New NU theater gearing up
It's hard to miss that there's a new addition to Niagara University's campus. This year, the Leary Theatre is getting a makeover.
Greg Fletcher, director of the NU Theatre Department, was able to give a bit more information about what the construction will look like once completed. The Elizabeth Ann Clune Center for Theatre, as it will be named, is a $3.1 million renovation project, which will hold about 135 people. Fletcher said much of the theater's new look is built around making sure the audience is comfortable. The new seats will be considerably wider than before. Fletcher's comparison was that while the standard Broadway seating is between 18 to 20 inches, the new theater's seats will be a full two-feet wide. The new space is scheduled to have soundproofing as well as air conditioning and heating. In addition, a new lobby built entirely from the ground up - where the old Commons on the Ridge used to be (a concessions area will be added). The stage will be constructed differently; the old Leary had a wide thrust-style stage, but the new one is an "intimate proscenium" according to Fletcher.
Of course, a nice little side note to this all, is that they are "definitely embracing NU purple" according to the director: the curtain and the carpeting in the new theater is going to be Niagara purple.
On top of everything else, the theater will finally have a permanent, official box office, with a computer system that will run everything.
So, what's happening with all the rumors that the dining hall is moving, and the theatre department is taking over that entire area?

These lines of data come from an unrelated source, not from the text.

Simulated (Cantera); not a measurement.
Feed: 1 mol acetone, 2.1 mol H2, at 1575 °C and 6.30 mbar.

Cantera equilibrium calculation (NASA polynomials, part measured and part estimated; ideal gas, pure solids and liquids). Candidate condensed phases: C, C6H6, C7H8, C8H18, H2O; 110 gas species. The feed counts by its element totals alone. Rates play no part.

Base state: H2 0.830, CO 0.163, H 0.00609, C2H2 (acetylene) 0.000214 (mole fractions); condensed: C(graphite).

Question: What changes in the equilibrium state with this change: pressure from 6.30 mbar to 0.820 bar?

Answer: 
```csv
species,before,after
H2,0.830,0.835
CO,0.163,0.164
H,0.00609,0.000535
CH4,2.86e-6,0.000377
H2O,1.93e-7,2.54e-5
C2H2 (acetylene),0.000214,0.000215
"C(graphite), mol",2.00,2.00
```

Well, between Fletcher and Judy Willard, assistant to the president for planning, the scoop on the "university's master plan". In short, that is the eventual goal. The dining hall will move to the back/east end of the current main lot, and the parking lot that is there will disappear, creating a green space. Around that will be the new science building a second academic building, and of course, the new dining hall.
Where Clet Dining currently is will turn into an area for rehearsal and dance studios, classrooms, offices - essentially moving of the whole theater department there, and freeing up the first floor Laboure wing for dorm rooms. However, there is no timeline set for this project.
The keys to the new theater get handed over in Feb. 2010 and the official opening is set for the May 1 gala performance of "Anything Goes" (and "they're on schedule so far" Fletcher said).
What does the student body think of this? The theater majors are ecstatic. When asked what she thought the best part of having the new space will be, Rachel Baron, performance theater senior, said, "Having a space made for theater. It allows for expansions of sets and scenery."
Victoria Wolcott, also a senior theater major, said, "It'll help make our shows here even better than they already are." In contrast, another senior student said "I didn't think anything was wrong with the old theater."